“I’ll pick thy head upon my sword,
And piss in thy very visonomy.”
(“Ram Alley,” Ludowick Barry, 1611,
edition of London, 1825.)
“The devil’s dung in thy teeth.”
(“The Honest Whore,” Thomas Dekkar,
1604, edition of London, 1825.)
“Again the coarsest word, khara. The allusion is to the vulgar saying, ‘Thou eatest skitel’ (that is, ‘Thou talkest nonsense’). Decent English writers modify this to ‘Thou eatest dirt;’ and Lord Beaconsfield made it ridiculous by turning it into ‘eating sand.’”—(“Arabian Nights,” Burton’s edition, vol. ii. pp. 222, 223.)
Readers of classical history will recall the incident of the outrage perpetrated by the mob of Tarentum upon the person of the Roman ambassador Posthumus, 282 B.C. A buffoon in the street threw filth upon his toga. The ambassador refused to be mollified, and tersely telling his assailants that many a drop of Tarentine blood would be required to wash out the stains, took out his departure. A cruel war followed, and the Tarentines were reduced to the rank of a conquered province.—(See “History of Rome,” Victor Duruy, English translation, Boston, 1887, vol. i. p. 462.)

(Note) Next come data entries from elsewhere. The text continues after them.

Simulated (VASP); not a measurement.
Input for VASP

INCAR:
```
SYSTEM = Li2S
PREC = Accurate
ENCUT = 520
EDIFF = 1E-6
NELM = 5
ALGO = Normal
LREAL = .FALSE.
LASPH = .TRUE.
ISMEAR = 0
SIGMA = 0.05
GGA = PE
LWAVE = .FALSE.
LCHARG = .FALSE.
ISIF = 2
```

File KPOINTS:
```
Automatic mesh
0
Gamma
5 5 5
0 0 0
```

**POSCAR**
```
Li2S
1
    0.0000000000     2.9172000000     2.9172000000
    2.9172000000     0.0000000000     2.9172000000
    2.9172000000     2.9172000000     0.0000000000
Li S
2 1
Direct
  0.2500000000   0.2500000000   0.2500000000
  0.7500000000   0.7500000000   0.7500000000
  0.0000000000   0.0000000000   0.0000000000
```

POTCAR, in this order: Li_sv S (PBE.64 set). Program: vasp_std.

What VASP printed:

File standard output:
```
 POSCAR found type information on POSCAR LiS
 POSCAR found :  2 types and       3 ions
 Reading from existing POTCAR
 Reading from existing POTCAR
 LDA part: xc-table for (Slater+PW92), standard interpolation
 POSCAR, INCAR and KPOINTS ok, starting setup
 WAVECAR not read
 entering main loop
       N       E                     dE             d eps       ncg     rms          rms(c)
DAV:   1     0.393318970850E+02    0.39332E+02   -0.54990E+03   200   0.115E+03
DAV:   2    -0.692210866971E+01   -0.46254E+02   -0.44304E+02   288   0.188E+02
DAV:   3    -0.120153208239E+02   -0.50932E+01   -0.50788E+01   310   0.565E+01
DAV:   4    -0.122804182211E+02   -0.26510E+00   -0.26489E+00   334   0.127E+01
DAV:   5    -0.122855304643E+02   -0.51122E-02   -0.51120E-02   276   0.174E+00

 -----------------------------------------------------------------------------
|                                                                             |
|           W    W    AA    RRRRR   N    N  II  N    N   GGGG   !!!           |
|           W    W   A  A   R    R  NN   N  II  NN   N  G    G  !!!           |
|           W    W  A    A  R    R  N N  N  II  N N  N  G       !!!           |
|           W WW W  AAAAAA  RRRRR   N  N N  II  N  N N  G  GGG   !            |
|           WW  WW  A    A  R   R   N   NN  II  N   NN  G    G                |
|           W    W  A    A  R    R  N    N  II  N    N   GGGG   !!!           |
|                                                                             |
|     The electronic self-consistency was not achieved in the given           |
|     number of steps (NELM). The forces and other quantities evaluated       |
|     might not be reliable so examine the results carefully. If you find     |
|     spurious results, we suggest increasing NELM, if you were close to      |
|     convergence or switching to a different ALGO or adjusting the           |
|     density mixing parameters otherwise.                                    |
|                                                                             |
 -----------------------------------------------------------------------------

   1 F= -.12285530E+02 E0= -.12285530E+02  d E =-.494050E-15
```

“When the multitude had come to Jerusalem, to the feast of unleavened bread, and the Roman cohort stood over the temple, ... one of the soldiers pulled back his garment, and stooping down after an indecent manner, turned his posteriors to the Jews, and spake such words as might be expected upon such a posture.” The narration describes the riot which followed as a result, and ten thousand people were killed.—(See Josephus, “Wars of the Jews,” book ii. edition of New York, 1821.)
The dispute between Richard the Lion-Hearted and the Arch-Duke of Austria, which resulted afterwards in the incarceration of the English king in a dungeon, had its rise in the great insult of throwing the Austrian standard down into a privy. Matthew of Paris says distinctly that Richard himself did this. “Now he, being over well disposed to the cause of the Norman, waxed wroth with the Duke’s train, and gave a headstrong, unseemly order for the Duke’s banner to be cast into a cesspool.”—(See “The Third Crusade and Richard the First,” T. A. Archer, in “English History from Contemporary Writers,” New York, 1889.)